Showing posts with label core retirement portfolio holdings. Show all posts
Showing posts with label core retirement portfolio holdings. Show all posts

Tuesday, September 5, 2023

A Retirement Portfolio Designed for Dividends

How hard can it be to design a good stock portfolio capable of pumping out four percent in dividend income annually? Back in late June, June 25th to be exact, I did jut that. I designed what I hoped would be a portfolio up to the task and I posted it for all to see. Now, to sit back and see it praised or criticized depending on its performance.

I started my portfolio with an initial one million dollars. From personal experience, I believe this is a reasonable starting value. I will do more work on this in the coming months. If I have to lower the initial value of my example portfolio, I will.

I am withdrawing four percent in the first year: $40,000 annually or $3,333.33 at the start of every month. I made my first withdrawal in August. I let the first month, July, slip by as I wanted to build up a little cash before entering the withdraw stage. I filled the portfolio in June, I did not try to time the market, and so dividends began accumulating immediately.

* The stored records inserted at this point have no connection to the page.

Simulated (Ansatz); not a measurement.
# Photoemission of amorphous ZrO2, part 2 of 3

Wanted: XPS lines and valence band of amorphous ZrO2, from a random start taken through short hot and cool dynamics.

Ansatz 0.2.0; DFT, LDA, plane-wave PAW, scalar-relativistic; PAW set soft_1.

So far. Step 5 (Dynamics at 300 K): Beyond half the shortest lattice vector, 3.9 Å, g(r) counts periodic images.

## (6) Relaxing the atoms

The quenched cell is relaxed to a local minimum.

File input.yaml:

Today, September 5, 2023, the retirement income portfolio is worth $1,008,083.36 after the withdrawal of $6,666.66 in two months (August and September). At this rate, at the end of 12 months, I will have withdrawn a full four percent in cash and the portfolio will have enjoyed a capital gain of 4.85%. Nice. Will this really come to pass. We will see.

To see the portfolio in its entirety, please click:

My latest crack at a "Retirement Portfolio"

Tuesday, February 14, 2023

Core holdings in a retirement portfolio

One is often advised to have one or more annuities in one's retirement portfolio. Although I believe that is good advice, I do not have any annuities in my portfolio. I look at the stable annuity payout, so stable that in twenty-five years it will be paying exactly what it is delivering today -- not a penny more nor a penny less -- and I cringe.

Then I compare this to the dividends paid by my core stock holdings. For instance, take Fortis (FTS). As reported by Gordon Pape, Fortis "recently increased its dividend for the 49th consecutive year." I find the idea of holding a utility like Fortis for 25 years a lot more appealing than holding an annuity for the same time period.

Fortis is a utility company based in St. John's Newfoundland but with operations extending into five Canadian provinces, nine U.S. states and three Caribbean countries. And Fortis is not the only good utility company in Canada. The short list of fine alternatives includes: Emera (EMA), Hydro One (H) and Canadian Utilities (CU).

I'd feel very comfortable holding 4-5% of my retirement portfolio in each of these companies for a total exposure to the utility sector of 16% to 20%.

Another sector in which all Canadian retirement portfolios should have exposure is banking. The Canadian banking system may be unique in the world. The five biggest Canadian banks control the sector. I would argue that all five Canadian banks are "too big to fail." Conservation of assets is a core goal of one's investment approach in retirement. The five biggest Canadian banks are safe and their dividends are safe as well. This year will mark 194 years without a dividend cut for the Bank of Montreal, 189 years without a cut for the Bank of Nova Scotia and 166 years for the TD bank.

The big five Canadian banks are: RY, BMO, TD, CIBC and BNS. I prefer to weight my investments in the banking sector by bank size. For this reason, I weight my investments in the banking sector toward the Royal Bank and the Bank of Montreal and away from the Bank of Nova Scotia. Still, with all five taken together, I find I feel comfortable with from 25% to 35% of my total portfolio invested in banks. And be aware, I am not adverse to investing in the National Bank (NA) even though it has been known to reduce its dividend in tough times.

Some core holdings for a Canadian retirement portfolio:

  • RY (Royal Bank)       
  • BMO (Bank of Montreal)
  • TD (Toronto Dominion Bank)
  • CM (Canadian Imperial Bank of Commerce)
  • BNS (Bank of Nova Scotia)
  • FTS (Fortis)
  • EMA (Emera)
  • H (Hydro One)
  • CU (Canadian Utilities)

After this, I would consider adding telecoms and pipelines to my retirement holdings.